Shared variables in a single user address space.
Lightweight UNIX processes (sproc())
Arena memory segment in a single user address space.
General UNIX processes (fork(), exec())
Arena segment mapped to multiple address spaces.
Shared Memory (SHMEM)
Parallel Virtual Machine (PVM)
Memory copy within node; HIPPI network between nodes.
Memory copy within node; special HIPPI Bypass interface between nodes.
A UNIX process consists of an address space, a large set of process state values, and one thread of execution. The main task of the IRIX kernel is to create processes and to dispatch them to different CPUs to maximize the utilization of the system.
IRIX contains a variety of interprocess communication (IPC) mechanisms, which are discussed in Chapter 2, “Interprocess Communication.” These mechanisms can be used to exchange data and to coordinate the activities of multiple, asynchronous processes within a single-memory system. (Processes running in different nodes of an Array must use one of the distributed models; see “Message-Passing Models”.)

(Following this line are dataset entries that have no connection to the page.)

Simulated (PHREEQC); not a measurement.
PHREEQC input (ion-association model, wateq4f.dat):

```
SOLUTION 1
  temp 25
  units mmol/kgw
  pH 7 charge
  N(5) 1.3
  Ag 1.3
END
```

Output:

In traditional UNIX practice, one process creates another with the system call fork(), which makes a duplicate of the calling process, after which the two copies execute in parallel. Typically the new process immediately uses the exec() function to load a new program. (The fork(2) reference page contains a complete list of the state values that are duplicated when a process is created. The exec(2) reference page details the process of creating a new program image for execution.)
IRIX also supports the system function sproc(), which creates a lightweight process. A process created with sproc() shares some of its process state values with its parent process (the sproc(2) reference page details how this sharing is specified).
In particular, a process made with sproc() does not have its own address space. It continues to execute in the address space of the original process. In this respect, a lightweight process is like a thread (see “Thread-Level Parallelism”). However, a lightweight process differs from a thread in two significant ways:
A lightweight process still has a full set of UNIX state values. Some of these, for example the table of open file descriptors, can be shared with the parent process, but in general a lightweight process carries most of the state information of a process.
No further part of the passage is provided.